KARACHI: The government raised Rs705 billion through an auction of market treasury bills despite Rs1.195 trillion bids offered mostly by banks on Wednesday.
The bidding trend showed that banks were saturated with liquidity and willing to park maximum in the government papers. The government remained around its target of Rs750bn but the accepted amount was much higher than the maturing amount of Rs630bn.
The revenue shortfall during the first 10 months of the current fiscal reported at Rs381bn but the cash-starved government has already borrowed about Rs3 trillion from commercial banks.
Market experts said bank deposits increased during the current financial year as they were not willing to extend loans to the private sector.
The bank advances to the private sector dropped by 81 per cent during the current fiscal year indicating the poor health of the economy. The IMF and WB predicted 0.5pc GDP growth this fiscal year.
One of the major reasons for the sharp decrease in lending to the private sector is the record interest rate. The State Bank’s policy rate is 21pc but the clients could get money at much higher rates from banks.
Bankers said there were two obvious reasons for this extremely low lending to the private sector -- unprecedented inflation of 36pc and banks unwilling to lend money amid a highly uncertain economic and political situation for obvious reasons.
This prolonged uncertainty devalued the local currency by 54pc in a year and the bankers said the high inflation with continued devaluation has left no option for the banks but to invest in the risk-free government papers.
The government borrowed the money at almost 22pc on Wednesday. This costly money would overload the government with debts and the domestic debt servicing would get the major share in the next budget.

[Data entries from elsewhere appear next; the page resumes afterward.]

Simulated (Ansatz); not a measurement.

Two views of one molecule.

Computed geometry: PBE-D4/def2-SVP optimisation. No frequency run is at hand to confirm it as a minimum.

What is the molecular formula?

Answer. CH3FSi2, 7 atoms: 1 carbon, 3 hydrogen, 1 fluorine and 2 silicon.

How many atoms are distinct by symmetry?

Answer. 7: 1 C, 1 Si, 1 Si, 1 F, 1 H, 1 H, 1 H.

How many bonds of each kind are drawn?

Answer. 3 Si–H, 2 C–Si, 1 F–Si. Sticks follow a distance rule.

At the same, the uncertainty about interest rates is still there in the financial sector. The increasing inflation could further push the State Bank to jack up its policy rate and this was the reason why the banks invest the highest amount in three-month papers.
The government accepted the highest amount of Rs613.2bn for 3-month papers at 21.99pc against the bids of Rs892bn.
The government raised Rs3.75bn and Rs39.3bn for six- and 12-month papers at 21.96pc and 21.97pc, respectively.
The government also raised Rs49.3bn through non-competitive bids making the total Rs705bn.
The government raised Rs40bn for 5 years through Pakistan Investment Bonds (PIBs) and Rs52.7bn for three- and two-year PIBs collectively.